Thursday, March 11, 2010

Carolyn Steel: How food shapes our cities

Here is the brief description and link to the video I shall review in this post:

Cities have lead to mankind distancing itself from nature. As more people move into cities more land is turned to grain fields. Feeding the 6 billion people in the world has lead to 19 million hectares of rain forest being destroyed to make way for farming. even then we do not spread the food around properly. About 1 billion people are obese while about 1 billion starve. Not a good ratio. About half the food in the U.S. gets thrown out rather than eaten.

How did this come about? Well according to Carolyn Steel about 10,000 years ago in a far eastern area called the fertile crescent (due to the areas shape). Here two world changing inventions cam about; Agriculture and urbanism. The discovery of grain as a high yield and stable food source lead to the establishment of permanent settlements possible. These settlements revolved around grain and the harvest. An example of how large settlements in ancient times were able to feed themselves is Rome. Access to water allowed for food to be transported over vast distances quickly so that food would not spoil.

17th century London was built around food routes. The area of the city by the river Thames was all docks and grain and fish markets. Once food routes are established in cities they rarely ever move. Meat is the exception as in pre-industrial time animals literally walked into the city. In any pre-industrial city plan you can see how they were built around food routes by streets named after food an so forth.

ironically some of the first passengers on when trains came about were pigs, sheep and poultry as railways allowed for food to be transported across land very quickly. This allowed for cities to be built almost anywhere and grow to any size. The picture at 9:00 shows how with the coming of the railway between 1840 and 1929 London grew to three times its original size (fires not withstanding).

The final emancipation of man cities from any relationship with nature came with the advent of the car. Now people didn't need to live near markets or near any smell associated with food. they could drive to market and back home again. This has lead to mankind alienating ourselves from nature and losing respect for food. We no longer smell or examine food to see if its fresh, we look at the label. if it does not look or seem right to use we simply throw it away. We are now dependent on system run by companies to access food, so while they promise easier access to food, it has actually become more difficult via the systems we have to go through. Ironic.

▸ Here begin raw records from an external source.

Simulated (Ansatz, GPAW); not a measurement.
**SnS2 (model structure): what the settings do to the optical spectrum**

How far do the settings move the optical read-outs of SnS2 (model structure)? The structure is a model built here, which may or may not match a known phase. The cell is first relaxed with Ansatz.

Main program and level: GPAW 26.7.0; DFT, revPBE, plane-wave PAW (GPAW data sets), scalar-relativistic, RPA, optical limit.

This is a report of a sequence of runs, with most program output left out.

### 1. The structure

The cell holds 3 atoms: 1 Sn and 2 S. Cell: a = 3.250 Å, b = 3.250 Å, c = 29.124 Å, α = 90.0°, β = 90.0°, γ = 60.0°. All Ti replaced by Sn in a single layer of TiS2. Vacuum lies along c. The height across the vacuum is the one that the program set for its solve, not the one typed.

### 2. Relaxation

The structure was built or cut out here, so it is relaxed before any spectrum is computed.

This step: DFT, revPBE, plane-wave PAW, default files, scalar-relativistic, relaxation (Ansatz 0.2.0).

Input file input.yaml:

An author 500 years ago named Thomas Moore wondered what we could do about mankind separating itself from nature. In his book Utopia he gives and example of a series of semi-independent city-states that were within walking distance of each other. Everyone grew food in their backyard and hand community dinners. The problem with this example and others is that they are Utopian, a Greek word meaning either "good place" or "no place". These examples are not real, only imaginary and only in concepts. Carolyn Steel has come up with an alternative: Sitopia or "food place" (from the Greek word for food sitos, and place topos). This is because she believes (and I agree) that we live in a world shaped by food and we can use food as a powerful concept and design tool for shaping our cities.

One project mentioned is a greenhouse in Toronto where kids are taught about food and how to grow it. This helps reconnect people with nature. Once we start doing this on alarger scale we can turn cities from crowded unproductive areas into a balance of metropolis and nature. A main concept behind this is If the City looks after the Country, thr Country looks after the City.